Final Magellan mission completes a revolution in spaceflight

IN a few months, we will say goodbye to one of the outstanding scientific explorers of our time - the Magellan Venus-mapping spacecraft.

Its radar has revealed 98 percent of the surface of that cloud-shrouded planet in stunning detail. The spacecraft now is helping scientists build a similarly detailed gravity map. But in October, controllers will sacrifice Magellan. It will dip far enough into the planet's atmosphere to burn up as it tests the aerodynamics of various maneuvers.

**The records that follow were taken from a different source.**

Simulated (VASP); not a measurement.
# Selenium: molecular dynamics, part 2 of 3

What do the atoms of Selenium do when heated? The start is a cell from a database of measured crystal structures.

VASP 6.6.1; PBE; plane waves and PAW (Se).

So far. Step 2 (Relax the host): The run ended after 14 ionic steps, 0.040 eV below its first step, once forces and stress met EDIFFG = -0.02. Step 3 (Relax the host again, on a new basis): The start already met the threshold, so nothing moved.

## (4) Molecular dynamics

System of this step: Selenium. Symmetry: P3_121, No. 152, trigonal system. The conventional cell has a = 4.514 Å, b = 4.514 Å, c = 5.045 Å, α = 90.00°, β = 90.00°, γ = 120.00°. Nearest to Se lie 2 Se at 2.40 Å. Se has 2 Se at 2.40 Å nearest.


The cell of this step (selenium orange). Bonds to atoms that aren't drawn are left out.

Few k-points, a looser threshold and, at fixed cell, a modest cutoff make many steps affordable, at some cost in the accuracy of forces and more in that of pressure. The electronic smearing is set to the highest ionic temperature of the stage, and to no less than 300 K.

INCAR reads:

Magellan will, of course, be remembered primarily for its Venus portrait. However, it will end its service in a manner that highlights a unique aspect of its mission that also is worth celebrating. For the first time in the development of spaceflight, engineers have dared to use the drag of a planet's atmosphere to change a spacecraft's orbit.

Such aerobraking can save a lot of rocket fuel. It is also dangerous. Small errors in navigation or misjudgments of the atmosphere's density and makeup could send a spacecraft off course. It might even drop too low and burn up. Spacecraft navigators have wondered for decades if aerobraking really is practical. Last year, they finally tried it with Magellan, and it worked.

When Magellan reached Venus on Aug. 10, 1990, it entered an orbit whose closest approach to the planet was 186 miles while its farthest distance was 5,270 miles. It did all of its mapping and made detailed gravity measurements in equatorial regions from the highly elliptical orbit.

To get detailed gravity readings over the rest of the planet, the project's scientific team wanted to move Magellan into a tight circular orbit close to the planet.

It would have taken nine times more fuel than Magellan had on board to do this using rocket thrusters alone. So on May 25 last year, controllers at the California Institute of Technology's Jet Propulsion Laboratory (JPL) in Pasadena, began dropping the orbit's low point to 87 miles. Once every orbit, Magellan skimmed Venus's thin outer atmosphere. The friction circularized the orbit. Gravity mapping began last August and continues.

The distribution of subsurface mass on Venus causes slight variations in its gravity field that show up as changes in Magellan's speed. These speed changes, in turn, make slight frequency shifts in the craft's radio signal. JPL's tracking stations can detect Magellan speed changes as small as 0.1 millimeters a second and do it every two seconds.

The insight the gravity data give is already paying off. Last week, JPL reported that the gravity data show evidence of active volcanic processes associated with some surface features. Geophysicist Suzanne Smrekar explained that the distribution of subsurface mass indicates several hot spots where molten material rises up in regions known as Alta Regio, Beta Regio, and Western Eistla. This causes the kind of volcanic action seen in Hawaii.

Dr. Smrekar explained that both top loading and bottom loading effects show up in the gravity data. In top loading, a large mass such as a mountain pushes down on the planet's crust. In bottom loading, an underlying mass indicates the welling up of hotter material beneath the surface.

Thanks to the ``magic'' of aerobraking, scientists now have gravity data to enrich their understanding of Magellan's radar maps. However, JPL has given the National Aeronautics and Space Administration (NASA), for whom it manages the Magellan project, more than a scientific bonus. It has given mission planners at that agency - and at every other space agency - confidence that they can use the cost-effective, fuel-saving techniques of aerobraking whenever they would be helpful.